Interview with Alexis O’Neill, author of JACOB RIIS’S CAMERA

It is an absolute delight for me to welcome my friend, Alexis O’Neill. In her book, JACOB RIIS’S CAMERA, Alexis shares the work of Riis as a photojournalist and reformer. His photographs of the Lower East Side were a catalyst for social change. Having done research about the Jewish community in New York, I was familiar with Jacob Riis’s photos. They capture the emotional essence of people, real people, who faced hardships beyond the imagination. These images continue to educate and inform us about the lives of immigrants and the history of those who came before us.

Beautifully illustrated by Gary Kelly, JACOB RIIS’S CAMERA tells the “story behind the story.” Who was Jacob Riis? What motivated him to do this important work? JACOB RIIS’S CAMERA is an important book for libraries, schools, and home collections.

As a journalist, Jacob Riis told stories with his photos. What drew you to write about him? 

Photojournalists are like picture book writers for adults. They marry words and images together for emotional impact. When Riis combined photos with his text, he was able to move people to make changes in the tenements in 19th century New York where his words alone hadn’t. As someone who used to live with a camera in my hands, I loved the way his photos touched me long before I knew anything about the man. But what convinced me to write about him was his autobiography, The Making of An American, a compelling, intimate, conversational account of his life. I wanted readers to know about what drove Riis in the service of social reform and his desire to make life better for children.

Alexis O’Neill

Jacob Riis’s book, HOW THE OTHER HALF LIVES, had a big impact on social reform. What do you think made his photos so compelling?

Two big reasons made Jacob Riis’s photos compelling. First, he offered the general public shocking first-hand proof of the terrible living conditions in the tenements at the time. Through these images, people could see why reform was necessary. Second, he was able to illuminate people in a way that made it possible for readers to identify with his subjects, especially when he focused on children.

New York’s Lower East Side holds an emotional connection for many Americans whose families immigrated to New York from their homelands. Do you feel a personal connection to the stories Jacob Riis told through his photographs?

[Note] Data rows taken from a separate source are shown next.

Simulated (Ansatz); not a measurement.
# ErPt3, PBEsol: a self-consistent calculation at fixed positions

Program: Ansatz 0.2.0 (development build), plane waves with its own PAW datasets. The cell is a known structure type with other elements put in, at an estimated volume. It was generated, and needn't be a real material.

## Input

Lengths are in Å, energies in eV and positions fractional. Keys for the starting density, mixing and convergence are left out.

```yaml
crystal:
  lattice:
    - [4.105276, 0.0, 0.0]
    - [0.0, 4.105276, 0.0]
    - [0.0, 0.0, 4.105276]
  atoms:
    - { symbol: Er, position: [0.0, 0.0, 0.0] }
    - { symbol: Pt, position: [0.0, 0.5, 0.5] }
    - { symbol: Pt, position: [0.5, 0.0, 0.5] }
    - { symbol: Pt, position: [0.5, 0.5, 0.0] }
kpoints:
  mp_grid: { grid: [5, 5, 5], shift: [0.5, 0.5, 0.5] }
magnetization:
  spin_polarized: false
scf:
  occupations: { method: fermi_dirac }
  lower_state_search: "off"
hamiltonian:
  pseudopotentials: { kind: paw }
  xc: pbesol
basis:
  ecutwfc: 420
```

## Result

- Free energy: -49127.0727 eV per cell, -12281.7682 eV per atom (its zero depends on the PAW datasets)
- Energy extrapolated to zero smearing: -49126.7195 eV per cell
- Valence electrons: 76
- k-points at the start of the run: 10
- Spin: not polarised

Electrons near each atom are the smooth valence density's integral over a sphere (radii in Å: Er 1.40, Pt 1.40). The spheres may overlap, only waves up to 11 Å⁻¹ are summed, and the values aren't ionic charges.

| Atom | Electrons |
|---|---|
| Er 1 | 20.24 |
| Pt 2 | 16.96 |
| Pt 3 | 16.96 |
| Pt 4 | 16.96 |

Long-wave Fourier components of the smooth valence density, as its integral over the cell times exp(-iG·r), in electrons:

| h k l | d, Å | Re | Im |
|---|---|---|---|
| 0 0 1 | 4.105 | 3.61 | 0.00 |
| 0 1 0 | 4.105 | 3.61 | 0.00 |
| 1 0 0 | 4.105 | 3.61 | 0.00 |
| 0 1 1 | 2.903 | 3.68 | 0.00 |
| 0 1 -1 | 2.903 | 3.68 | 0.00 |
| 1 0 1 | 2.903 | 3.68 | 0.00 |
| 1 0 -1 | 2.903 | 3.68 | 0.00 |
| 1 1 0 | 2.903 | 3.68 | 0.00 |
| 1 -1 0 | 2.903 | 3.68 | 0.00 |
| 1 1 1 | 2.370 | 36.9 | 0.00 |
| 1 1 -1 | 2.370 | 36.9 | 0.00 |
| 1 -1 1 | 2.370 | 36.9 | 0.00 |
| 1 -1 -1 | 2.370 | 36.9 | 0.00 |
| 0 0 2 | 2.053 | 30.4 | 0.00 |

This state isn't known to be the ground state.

My own grandparents were immigrants – one couple from Cork, Ireland, the other from Nova Scotia, Canada – who lived in the Boston area where triple-decker housing dominated neighborhoods. The apartments housed ever-changing numbers of cousins and extended family members as they found jobs and, eventually, moved into their own living spaces. So I feel a kinship with those who go through hard times trying to find a better life in a new country.  

What do you hope younger readers come away with after they read Jacob Riis’s Camera? 

Jacob Riis’s interest in helping impoverished people with substandard housing conditions began when he was twelve in Ribe, Denmark. I hope readers see that the interests they have when they are young are worth pursuing as they get older. I hope readers see that Riis’s lifelong concern about the poor sustained him through his long, persistent crusade as an adult to reform housing in New York City. I also hope that they recognize how cameras and photographs can play an important role as tools of social change.

What surprised you most about Jacob Riis?

Although Riis is considered by to be the father of photojournalism, I was surprised to find that Riis didn’t consider himself a photographer. “I had use for it,” he wrote, “but beyond that I never went. . .  I am no good at all as a photographer.” In fact, Riis was very careful to preserve his writings, but was so casual about his slides, prints and negatives that they were almost lost when his house faced a wrecking ball. Alexander Alland, Sr., whose photographs a critic once compared to Riis’s, managed to find and save them before they were destroyed.

Jacob Riis’s Camera: Bringing Light to Tenement Children
by Alexis O’Neill, illustrated by Gary Kelley
Calkins Creek/Boyds Mills & Kane 2020

ALEXIS O’NEILL, Ph.D. is the author of fiction and nonfiction pictures books including Loud Emily (Simon & Schuster) The Recess Queen (Scholastic Press); Estela’s Swap (Lee & Low); The Kite That Bridged Two Nations: Homan Walsh and the First Niagara Suspension Bridge (Calkins Creek); Jacob Riis’s Camera: Bringing Light to Tenement Children (Calkins Creek); and The Efficient, Inventive (Often Annoying) Melvil Dewey (Calkins Creek). Alexis is the recipient of the California Reading Association’s Dr. Marcus Foster Memorial Award for making significant and outstanding contributions to reading throughout California and is an instructor for the UCLA Extension Writers’ Program.